5 Investing Habits Which Will Serve You Well For Life

Our readers often ask me to share my best tips for building good habits of investing. In this article, I’ll share the five investing habits which will serve you well for your investing career. 

The 5 investing habits:

  1. Don’t look
  2. Rebalance annually
  3. Invest like a robot
  4. View dips as a buying opportunity
  5. Aim to pay zero fees
Investing Habits

Investing habit 1: don’t look

To act like a real investment pro, ignore your investments. 

Any new investor will find it difficult to resist checking the value of their best stockbroker account every day, or even more frequently. It’s genuinely very addictive. The act of logging into a stockbroker account provides a similar dopamine hit to spinning a slot machine reel. You don’t know whether it’ll be good news or bad, but there’s a chance that the value will have increased significantly and that’s an exciting prospect. In this sense, investing is not unlike gambling at all.

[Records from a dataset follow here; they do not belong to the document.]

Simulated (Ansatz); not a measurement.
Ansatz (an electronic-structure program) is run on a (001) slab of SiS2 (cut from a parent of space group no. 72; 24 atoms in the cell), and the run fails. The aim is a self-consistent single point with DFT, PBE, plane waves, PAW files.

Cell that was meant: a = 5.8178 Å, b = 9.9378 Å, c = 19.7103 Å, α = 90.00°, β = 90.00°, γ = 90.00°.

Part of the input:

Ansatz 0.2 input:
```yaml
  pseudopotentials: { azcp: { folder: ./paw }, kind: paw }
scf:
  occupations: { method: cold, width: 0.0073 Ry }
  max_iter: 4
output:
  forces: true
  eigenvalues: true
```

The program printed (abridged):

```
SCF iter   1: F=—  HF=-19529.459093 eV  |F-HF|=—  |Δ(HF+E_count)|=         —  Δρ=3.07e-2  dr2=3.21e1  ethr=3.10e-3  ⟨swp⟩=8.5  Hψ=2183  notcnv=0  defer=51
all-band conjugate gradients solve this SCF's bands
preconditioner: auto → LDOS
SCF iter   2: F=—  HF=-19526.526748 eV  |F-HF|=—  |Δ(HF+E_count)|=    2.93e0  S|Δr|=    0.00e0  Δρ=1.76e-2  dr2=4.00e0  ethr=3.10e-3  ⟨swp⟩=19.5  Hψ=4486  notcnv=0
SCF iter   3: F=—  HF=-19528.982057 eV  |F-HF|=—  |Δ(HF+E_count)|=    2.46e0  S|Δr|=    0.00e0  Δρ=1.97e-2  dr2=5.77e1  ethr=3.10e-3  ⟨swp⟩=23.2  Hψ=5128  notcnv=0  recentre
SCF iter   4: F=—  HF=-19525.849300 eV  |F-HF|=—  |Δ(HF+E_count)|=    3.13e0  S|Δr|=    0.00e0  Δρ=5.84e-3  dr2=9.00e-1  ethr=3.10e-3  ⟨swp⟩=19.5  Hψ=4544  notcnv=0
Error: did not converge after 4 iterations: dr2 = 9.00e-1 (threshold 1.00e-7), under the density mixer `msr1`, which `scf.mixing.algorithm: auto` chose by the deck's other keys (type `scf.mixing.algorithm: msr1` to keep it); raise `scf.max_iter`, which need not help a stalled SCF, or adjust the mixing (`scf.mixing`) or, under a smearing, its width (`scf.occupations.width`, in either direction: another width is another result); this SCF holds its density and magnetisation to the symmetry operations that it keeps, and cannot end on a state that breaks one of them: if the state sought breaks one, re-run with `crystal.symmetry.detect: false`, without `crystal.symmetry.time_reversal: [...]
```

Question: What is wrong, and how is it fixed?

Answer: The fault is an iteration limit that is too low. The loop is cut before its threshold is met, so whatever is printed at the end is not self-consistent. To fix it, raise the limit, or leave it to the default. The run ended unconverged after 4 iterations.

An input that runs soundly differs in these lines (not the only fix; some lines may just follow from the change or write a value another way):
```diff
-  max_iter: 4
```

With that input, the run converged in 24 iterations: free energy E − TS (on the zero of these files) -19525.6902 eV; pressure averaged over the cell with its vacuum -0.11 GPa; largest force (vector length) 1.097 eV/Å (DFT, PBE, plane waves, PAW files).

A healthy habit is doing the opposite; checking the value of your account as little as possible – fortnightly or monthly feels like a sensible balance. 

Why is this? Well, constantly checking your investment portfolio value creates a useless stream of good and bad news which can make investing feel like a tense or even stressful activity. 

Consider a portfolio that rises by 3%, falls by 5% then recovers back to its starting point all within the space of a week. If you stuck to a fortnightly login, you would not have ridden this drama by its coat-tails. But for those daily checkers, this would have been a distracting adventure with all the worry and self-doubt that you didn’t invest in the best companies or the best funds that comes along with a temporary fall in the market. 

Take a long view, consistent with your overall investment objectives. You are investing for growth in your portfolio over a 5 year period, not a 5 day period. 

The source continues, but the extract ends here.